A pearl of Istanbul's glory days is about to mark the first anniversary of its reappearance.
The Pera Palace Hotel, born in the gilded age of the Orient Express, reopened its doors last September after a monumental feat of restoration lasting over two years at a cost of 23 million Euros. As a "museum-hotel," the building required a refurbishing program of heritage-scale finesse, involving academicians and distinguished artisans.
Gone is the genteel shabbiness of recent years, replaced by a vividly revived elegance --sumptuous but understated. It's the sort of deluxe you can feel at home in (and pay less than $400 for), perched overlooking the Golden Horn, right off pedestrianized Istiklal Street, the ambling artery of European Beyoglu. There's Carrera marble, Murano lamps, a six-domed tea salon, a celebrated "birdcage" elevator--all now accompanied by a terrific spa of some 280 sq. meters which include a hammam and heated pool.
Guests and Mysteries
Opened in 1892, the Pera Palace was the first luxury hotel in Istanbul, built to accommodate the swells arriving on the Orient Express, which terminated across the Golden Horn at Sirkeci Station in old Constantinople. The guest book here is heavy with potentates, prime ministers, and the likes of Garbo and Mata Hari, Hitchcock and Hemingway, and of course Agatha Christie, who wrote Murder on the Orient Express in Room 411 in the early '30's.

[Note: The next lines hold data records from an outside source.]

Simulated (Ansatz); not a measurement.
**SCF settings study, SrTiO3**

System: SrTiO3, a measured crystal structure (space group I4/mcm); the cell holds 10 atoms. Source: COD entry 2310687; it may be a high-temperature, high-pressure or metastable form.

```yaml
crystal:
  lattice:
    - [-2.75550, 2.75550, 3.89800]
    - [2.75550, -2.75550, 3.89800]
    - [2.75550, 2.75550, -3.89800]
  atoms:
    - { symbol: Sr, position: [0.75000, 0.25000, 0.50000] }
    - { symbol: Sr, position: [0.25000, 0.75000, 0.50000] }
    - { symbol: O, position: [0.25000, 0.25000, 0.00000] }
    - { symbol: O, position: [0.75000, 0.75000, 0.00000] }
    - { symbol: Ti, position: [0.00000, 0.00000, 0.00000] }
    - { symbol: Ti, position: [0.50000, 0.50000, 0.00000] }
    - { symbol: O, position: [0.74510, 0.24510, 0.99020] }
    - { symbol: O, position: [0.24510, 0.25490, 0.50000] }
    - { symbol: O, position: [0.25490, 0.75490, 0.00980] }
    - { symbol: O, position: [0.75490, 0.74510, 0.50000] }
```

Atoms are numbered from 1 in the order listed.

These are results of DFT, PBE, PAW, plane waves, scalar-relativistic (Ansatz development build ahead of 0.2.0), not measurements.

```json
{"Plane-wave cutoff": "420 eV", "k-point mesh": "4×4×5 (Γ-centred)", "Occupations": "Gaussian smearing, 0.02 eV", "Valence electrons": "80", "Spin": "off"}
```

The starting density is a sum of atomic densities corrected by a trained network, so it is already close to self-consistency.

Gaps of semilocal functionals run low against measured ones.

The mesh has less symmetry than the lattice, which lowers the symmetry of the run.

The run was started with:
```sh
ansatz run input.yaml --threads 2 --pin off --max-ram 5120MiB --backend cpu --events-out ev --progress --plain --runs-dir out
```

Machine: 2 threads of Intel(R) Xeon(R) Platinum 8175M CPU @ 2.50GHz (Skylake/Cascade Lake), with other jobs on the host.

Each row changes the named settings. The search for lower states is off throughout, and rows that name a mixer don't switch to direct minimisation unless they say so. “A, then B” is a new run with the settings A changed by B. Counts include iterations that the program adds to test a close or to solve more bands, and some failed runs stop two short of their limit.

The supposed lock key to the mystery writer's supposed secret diary, recording the truth of her celebrated 10-day unexplained disappearance in 1926, was recovered in Room 411 in 1979, through the actions of a spiritual medium. The room is still rentable for would-be writers of bestsellers (aren't we all?).
The Elegance of Ataturk
Not rentable, but visitable and much worth it, is Room 101, which houses a little museum to frequent guest Ataturk, the founder of the Turkish Republic. The setting is fitting for a man for whom European-style dandyism was a political statement, whose style was that of a silent movie star. Here are Ataturk's Panama hat, his linen summer clothes, and, on a note of eerie tragedy, the carpet given to him with a clock image woven in--its clock hands set to the exact hour when he would die some years later.
A Green Raki for Musing
You can ponder the Pera's mysteries over slim glass of raki in the Orient Bar, as I did. I made mine a "green" raki, from fresh grapes rather than raisins. It's a fruitier version of Turkey's tipple, and I recommend it highly.